By Francis Scarcella
The Daily Item
SUNBURY — A Northumberland resident appealing his 2012 conviction on 35 drug charges must forfeit his 10 vehicles and the $13,000 in his possession the day he was arrested, a Northumberland County judge ruled Thursday.
Neil Andrew Neidig, 52, of 572 Duke St., and 343 Ellison Ave., Lake Placid, Fla., appeared in Northumberland County Court on Thursday to contest a request from the state attorney general’s office that he turn over his fleet of vehicles and motorcycles because it was purchased with drug money.
Neidig continuously shook his head after a drug agent and state trooper testified that because Neidig didn’t have a job, the only way the vehicles could have been purchased was through his drug-selling operation.
Neidig was arrested June 3, 2011, after state police in Monroe County found $13,000, 13 pounds of marijuana and several switchblades in the vehicle he was driving.
Police had used confidential informants and controlled drug purchases for months while investigating Neidig, they said.
Neidig was sentenced to 14 to 30 years in state prison following his conviction.
President Judge Robert Sacavage listened as Lewisburg attorney Brian Ulmer, during the nearly 90-minute hearing, asked to delay the proceedings because Neidig has appealed his conviction.
Sacavage delayed his verdict not even five minutes in telling Neidig to turn over the 10 vehicles and that he would lose the $13,000 in cash.
Deputy Attorney General Robert Stewart III was pleased with the results.
“We are happy with the outcome,” he said. “This is what we had hoped for.”
During a four-day trial in July 2012, several witnesses testified against Neidig, including his daughter, Amy Nicole Neidig.
Neil Neidig asked to be removed from the courtroom in July 2012 while his daughter testified that her father taught her — what Deputy Attorney General David Gorman called — “the family business.”
Amy Nicole Neidig admitted working with her father and said she supplied drugs to Juan Dockey, a confidential police informant, on numerous occasions.
Amy Nicole Neidig was sentenced to probation for her part in the drug operation and several law enforcement officials and Sacavage praised the 21-year-old for having the courage to testify against her father.
Amy Nicole Neidig was in court Thursday and was asked about her father’s job history.
“I know he got disability,” she said. “I know he worked at a few places.”

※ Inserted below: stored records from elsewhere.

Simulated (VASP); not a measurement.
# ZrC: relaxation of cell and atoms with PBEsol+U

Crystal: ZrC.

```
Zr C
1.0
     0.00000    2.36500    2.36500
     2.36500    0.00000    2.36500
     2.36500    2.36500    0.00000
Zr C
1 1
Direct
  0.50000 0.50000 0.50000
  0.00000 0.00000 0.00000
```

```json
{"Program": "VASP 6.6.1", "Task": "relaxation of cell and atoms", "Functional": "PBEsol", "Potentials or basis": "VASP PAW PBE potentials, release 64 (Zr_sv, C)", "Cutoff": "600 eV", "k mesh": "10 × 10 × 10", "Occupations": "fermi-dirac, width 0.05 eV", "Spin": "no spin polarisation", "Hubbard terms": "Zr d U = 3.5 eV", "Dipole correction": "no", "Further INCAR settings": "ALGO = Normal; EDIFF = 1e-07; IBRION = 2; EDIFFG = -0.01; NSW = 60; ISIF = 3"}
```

Neil Neidig had received a substantial inheritance and had several jobs in the 1990s that led him to great wealth, Ulmer contended.
Ulmer tried to grill Amy Nicole Neidig about her father’s past jobs.
“I was a child,” she said. “I have no idea what he did in the 1990s.”
Stewart, the deputy attorney general, told Sacavage the attorney general’s office sent Neil Neidig a form to complete and provide the state with tax returns or any other documents proving he had money, but Neil Neidig refused to respond.
Stewart said the 10 vehicles were all the state was able to seize because anything Neil Neidig owns in Florida can not be attached.
There may be more vehicles and several motorcycles down South, Stewart said.
Neil Neidig said that one of his vehicles was worth more than $100,000 but Stewart said the entire lot of cars is only worth about $36,000.
The vehicles will be sold at auction, Stewart said.